Bernard Weatherill - Personal Life

Personal Life

He was the son of Bernard Bruce Weatherill (1883–1962) and Annie Gertrude Weatherill (née Creak) (1886–1966). He married Lyn Eatwell (1928–) in 1949 and they had 3 children: sons Bernard R., QC (born 1951) and H. Bruce (born 1953) and daughter Virginia (born 1955). Weatherill was known as "Jack", while his twin sister (baptismal name Margery) was called "Jill".

He became a Freeman of the City of London in 1949, and of the Borough of Croydon in 1983.

He was a member of three City of London Livery Companies: the Worshipful Company of Merchant Taylors, the Worshipful Company of Blacksmiths, and the Worshipful Company of Gold and Silver Wyre Drawers.

He was sworn of the Privy Council in 1980.

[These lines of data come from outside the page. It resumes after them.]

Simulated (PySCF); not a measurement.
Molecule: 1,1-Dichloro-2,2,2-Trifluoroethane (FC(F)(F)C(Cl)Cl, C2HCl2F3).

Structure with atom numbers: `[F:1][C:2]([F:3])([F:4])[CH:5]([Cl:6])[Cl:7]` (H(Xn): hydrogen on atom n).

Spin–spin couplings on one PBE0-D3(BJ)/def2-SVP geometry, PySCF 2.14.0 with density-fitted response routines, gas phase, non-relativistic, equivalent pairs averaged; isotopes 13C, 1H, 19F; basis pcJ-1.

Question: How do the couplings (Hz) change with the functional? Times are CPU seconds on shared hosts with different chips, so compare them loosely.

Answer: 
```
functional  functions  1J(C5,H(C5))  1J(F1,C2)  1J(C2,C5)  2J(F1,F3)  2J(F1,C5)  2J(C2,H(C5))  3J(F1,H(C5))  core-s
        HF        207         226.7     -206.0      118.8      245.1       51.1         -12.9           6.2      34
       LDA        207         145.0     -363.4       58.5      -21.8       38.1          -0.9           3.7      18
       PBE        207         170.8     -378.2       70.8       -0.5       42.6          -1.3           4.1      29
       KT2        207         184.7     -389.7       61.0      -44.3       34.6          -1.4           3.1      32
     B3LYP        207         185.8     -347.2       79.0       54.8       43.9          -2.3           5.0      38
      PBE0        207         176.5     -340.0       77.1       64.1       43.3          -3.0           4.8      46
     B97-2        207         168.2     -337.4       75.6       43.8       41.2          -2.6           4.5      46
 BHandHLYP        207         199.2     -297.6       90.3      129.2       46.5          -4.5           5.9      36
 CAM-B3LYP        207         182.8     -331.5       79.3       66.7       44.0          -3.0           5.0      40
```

In 1989, he succeeded the Lord Blake as High Bailiff and Searcher of the Sanctuary of Westminster Abbey. He resigned both of those offices at the end of 1998 in protest of the manner in which the Dean and Chapter dealt with terminating the employment of the organist. He was succeeded by Sir Roy Strong.

He was Vice-Chancellor of the British charitable Order of St John of Jerusalem from 1983 through 2000, and was a knight thereof from 1992.

An Urdu-speaker, he was decorated with the Hilal-i-Pakistan (Crescent of Pakistan, second class) by the government of Pakistan in 1993.

In 1994, he was named a Deputy Lieutenant of Kent.

Lord Weatherill was a member of the European Reform Forum.

Weatherill was an advocate for vegetarianism and appeared at the first Vegetarian Rally in Hyde Park in 1990, alongside Tony Benn. He once stated; "as a life long vegetarian I believe that since man cannot give life he has no moral right to take it away".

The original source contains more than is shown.